Crawling in Open Source, Part 1

Feb 172011

Today I present you this excellent and comprehensive article on an open source search engine: Nutch, you can find the original article with the code examples here

After reading this article readers should be somewhat familiar with the basic crawling concepts and core MapReduce jobs in Nutch.

What is a web crawler?

A Web Crawler is a computer program that usually discovers and downloads content from the web via an HTTP protocol. The discovery process of a crawler is usually simple and straightforward. A crawler is first given a set of URLs, often called seeds. Next the crawler goes and downloads the content from those URLs and then extracts hyperlinks or URLs from the downloaded content. This is exactly the same thing that happens in the real world when a human is interfacing with a web browser and clicks on links from a homepage, and pages that follow, one after another.

When a web crawler discovers new URLs to follow, it then goes to fetch the content from those URLs – just like a normal browser fetches the content when links on a web page are clicked. The download part is even simpler. In the simplified case of HTTP, a network connection to the host is opened, an HTTP request is sent, an HTTP response is read from the wire and then the network connection is closed. A crawler might also support other means of getting the content, making it capable of finding and fetching content from various different places like local or shared file systems, ftp servers, mail boxes etc.

Crawler use cases

Generally speaking, crawlers are used to find and bring in the content that interests you. Often the reason is that you want to make that information searchable by indexing it. The use case and context for crawling can vary greatly depending on the task at hand. For example the most popular web search engines, like Google and Yahoo, deploy a web crawler that primarily finds content that is publicly available via the web. The main challenge for such a generic web crawler is obviously scalability. The crawler architecture needs to be efficient because the amount of content to crawl is enormous and growing all the time at ever increasing speeds. Another example, of a completely different kind of use case, is a price comparison site where users are presented with products and their price information from various online shops.

To gather such information one could implement a crawler that continuously re-crawls content from a predefined set of web sites, and is mainly interested in just a few specific URLs from those sites. A crawler in an enterprise search context possesses yet another set of features important for that context. Usually, an enterprise crawler needs to understand and extract information from various different document formats and access those documents from many different places like mail boxes, CRM systems, and content management systems. Understanding many different document formats plays an important role.

And there are many other examples of crawling needs that lie in between these examples that each require a slightly different set of requirements for the crawler to fulfill.

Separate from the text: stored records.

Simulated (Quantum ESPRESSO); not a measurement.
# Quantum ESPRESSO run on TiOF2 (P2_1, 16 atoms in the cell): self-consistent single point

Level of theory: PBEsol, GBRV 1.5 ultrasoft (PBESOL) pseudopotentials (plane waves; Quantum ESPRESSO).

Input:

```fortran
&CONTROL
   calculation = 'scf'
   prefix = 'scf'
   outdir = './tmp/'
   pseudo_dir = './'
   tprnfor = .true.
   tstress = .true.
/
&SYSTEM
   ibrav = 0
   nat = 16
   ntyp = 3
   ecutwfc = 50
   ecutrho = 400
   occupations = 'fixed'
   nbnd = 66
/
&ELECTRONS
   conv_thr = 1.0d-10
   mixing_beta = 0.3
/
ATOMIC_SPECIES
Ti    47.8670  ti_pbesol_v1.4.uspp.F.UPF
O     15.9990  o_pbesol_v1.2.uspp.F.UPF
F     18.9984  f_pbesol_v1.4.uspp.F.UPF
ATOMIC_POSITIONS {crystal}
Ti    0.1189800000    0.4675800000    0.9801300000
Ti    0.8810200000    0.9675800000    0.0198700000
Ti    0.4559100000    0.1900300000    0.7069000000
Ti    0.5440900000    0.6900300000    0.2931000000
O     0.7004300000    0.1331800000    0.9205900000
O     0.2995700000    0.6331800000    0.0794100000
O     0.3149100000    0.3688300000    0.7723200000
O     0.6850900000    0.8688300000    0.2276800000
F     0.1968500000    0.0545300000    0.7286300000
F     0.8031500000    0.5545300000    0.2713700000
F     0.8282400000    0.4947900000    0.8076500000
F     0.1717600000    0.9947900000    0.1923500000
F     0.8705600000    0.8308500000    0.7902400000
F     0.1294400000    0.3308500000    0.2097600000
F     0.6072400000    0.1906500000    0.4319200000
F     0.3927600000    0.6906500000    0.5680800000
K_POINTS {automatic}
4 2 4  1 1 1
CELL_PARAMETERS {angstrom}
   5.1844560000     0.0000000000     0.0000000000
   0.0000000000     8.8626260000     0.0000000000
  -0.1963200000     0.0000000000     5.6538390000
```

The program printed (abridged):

Essential crawler components

There are a few features or characteristics that are very important for a crawler. The most important single feature every crawler should contain is a sense of politeness. Since crawling content from web sites uses resources from the target server, like network bandwidth and processor time, it is mandatory to limit the frequency a crawler accesses particular content or else the target server would soon become inaccessible to real users. Owners of a website may also want to expose only some part of the available content to web crawlers. For such cases there exists a method called Robots Exclusion Standard that gives the owner of a web site the means to control what and how often something is fetched from the server. A polite crawler respects such rules. Politeness is not just following the rules, but respecting a site’s resources even when such rules are not explicitly specified by limiting the frequency of your crawler’s visits. The most common components of a crawler include a queue, fetcher, extractor and content repository.

The queue contains URLs to be fetched. It may be a simple memory based, first in, first out queue, but usually it’s more advanced and consists of host based queues, a way to prioritize fetching of more important URLs, an ability to store parts or all of the data structures on disk and so on. The fetcher is a component that does the actual work of getting a single piece of content, for example one single HTML page. The extractor is a component responsible for finding new URLs to fetch, for example by extracting that information from an HTML page. The newly discovered URLs are then normalized and queued to be fetched. The content repository is a place where you store the content. Later the content is processed and finally indexed. I am not going to go into more detail about crawler architectures and implementation details, but will instead take a closer look at one open source java crawler implementation: Apache Nutch.

Apache Nutch

Nutch was originally implemented by Doug Cutting and Michael Cafarella et al. in around 2002. The goal was to make Nutch a web scale crawler and search application capable of fetching billions of URLs per month, maintain an index of these pages and allow searching of that index 1000 times per second. The original design was proven to scale up to 100 million documents but became impractical with problems of maintenance at such a scale. During 2004, after the incubation process, Nutch became part of Apache. Soon after Google published its MapReduce paper in 2004, the Nutch architecture was rewritten to take advantage of MapReduce, and a new data storage system called NutchDistributedFileSystem (NDFS) was implemented.

This new architecture allowed Nutch to be run on a large cluster of machines, making the architecture scalable both in processing power and data storage. Later both the MapReduce execution framework and NDFS were promoted to a top level Apache project called Apache Hadoop. Hadoop solves much of the maintenance issues Nutch had in the pre-MapReduce era. After setting up a Hadoop cluster you can control Nutch crawling from one single machine despite the size of the cluster you are running Nutch on. Nutch as it exists today is still pretty much an application that helps you to build a generic web search engine. It supports fetching content with various protocols such as HTTP, HTTPS, FTP and local file system. Nutch can also extract textual content from several document formats like HTML, RSS, ATOM, PDF, ms formats (doc, excel, ppt), etc right out of the box. Nutch is not for everyone as some quite low level skills are still required to run a crawl and maintain the indexes.

Apache Nutch Internals

Running Nutch consists of executing several commands from the shell in sequence. Those commands each launch one or more MapReduce jobs that are executed by Hadoop. Next I will walk you through some of the most important commands and how they are constructed as MapReduce jobs and tasks. I’ll use Python-like pseudocode to describe the functions in simplified examples for illustration purposes, but this should still capture the most essential aspects of each job. Before going into the individual commands,the core terms and components that I will refer to later in this article need to be explained. The Crawl Database is a data store where Nutch stores every URL, together with the metadata that it knows about. In Hadoop terms it’s a Sequence file (meaning all records are stored in sequential manner) consisting of tuples of URL and CrawlDatum. Many other data structures in Nutch are of similar structure and no relational databases are used. The rationale behind this kind of data structure is scalability.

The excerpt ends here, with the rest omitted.